Max Glickman is son to an atheist boxer, Jack 'The Jew' Glickman, and a glamorous card-playing mother. Growing up in the peace and security of the 1950s Manchester suburbs, the word 'extermination' haunts his vocabulary and Nazis lurk in his imagination. When his childhood friend Manny is released from prison - why was he sent there? - the tug of religion and history proves too strong to be ignored and Max must accept there is no refuge from the dead...
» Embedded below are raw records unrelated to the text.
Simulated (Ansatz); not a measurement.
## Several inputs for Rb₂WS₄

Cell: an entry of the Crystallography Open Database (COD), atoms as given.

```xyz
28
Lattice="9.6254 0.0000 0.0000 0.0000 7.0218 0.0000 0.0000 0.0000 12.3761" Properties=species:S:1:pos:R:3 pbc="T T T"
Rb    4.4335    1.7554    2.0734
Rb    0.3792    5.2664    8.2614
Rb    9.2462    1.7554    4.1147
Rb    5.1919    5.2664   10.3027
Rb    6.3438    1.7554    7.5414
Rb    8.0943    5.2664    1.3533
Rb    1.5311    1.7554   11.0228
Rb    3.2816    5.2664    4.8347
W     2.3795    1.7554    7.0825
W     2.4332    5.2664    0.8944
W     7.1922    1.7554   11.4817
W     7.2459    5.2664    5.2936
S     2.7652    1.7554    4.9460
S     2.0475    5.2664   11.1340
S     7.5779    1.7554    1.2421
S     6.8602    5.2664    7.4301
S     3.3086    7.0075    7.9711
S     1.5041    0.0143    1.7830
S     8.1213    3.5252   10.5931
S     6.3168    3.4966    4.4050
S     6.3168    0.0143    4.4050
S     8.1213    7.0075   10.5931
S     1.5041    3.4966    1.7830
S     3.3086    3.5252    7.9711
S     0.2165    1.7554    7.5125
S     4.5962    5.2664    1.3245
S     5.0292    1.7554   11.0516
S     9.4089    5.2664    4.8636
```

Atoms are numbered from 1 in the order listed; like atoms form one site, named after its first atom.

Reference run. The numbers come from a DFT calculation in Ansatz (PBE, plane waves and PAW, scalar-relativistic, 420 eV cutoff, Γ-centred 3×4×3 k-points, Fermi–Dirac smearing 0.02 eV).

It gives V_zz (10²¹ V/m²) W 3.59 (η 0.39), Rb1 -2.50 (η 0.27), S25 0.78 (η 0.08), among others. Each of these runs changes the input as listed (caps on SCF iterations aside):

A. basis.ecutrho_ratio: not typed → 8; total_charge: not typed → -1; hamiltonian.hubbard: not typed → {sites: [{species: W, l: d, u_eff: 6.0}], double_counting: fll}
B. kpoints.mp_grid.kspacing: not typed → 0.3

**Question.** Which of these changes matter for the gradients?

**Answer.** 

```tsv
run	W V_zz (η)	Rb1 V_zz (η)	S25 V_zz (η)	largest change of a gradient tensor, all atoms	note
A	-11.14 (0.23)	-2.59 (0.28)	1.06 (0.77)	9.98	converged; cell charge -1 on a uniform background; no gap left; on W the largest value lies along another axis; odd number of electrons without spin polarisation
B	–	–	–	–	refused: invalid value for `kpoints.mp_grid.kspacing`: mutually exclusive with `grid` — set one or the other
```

"The novel is beautifully structured and Max’s first-person narration is the perfect vehicle for exploring a thought expressed in Jacobson’s previous book: that "in America the Jews had taken on a version of the national identity [and] had made the American cause their own", yet in England, they had struggled merely for the right to be left alone." - Jonathan Derbyshire, Financial Times
"(T)he most brilliantly ambitious (and ambitiously brilliant) of his eight novels (….) Jacobson manages to keep both of these story engines revving while never letting up on his affectionate, highly evocative detailing of the smaller family dramas that provide no end of light relief." - Tim Adams, New Statesman
Howard Jacobson has written sixteen novels and five works of non-fiction. He won the Bollinger Everyman Wodehouse Award in 2000 for The Mighty Walzer and then again in 2013 for Zoo Time. In 2010 he won the Booker Prize for The Finkler Question; he was also shortlisted for the prize in 2014 for J.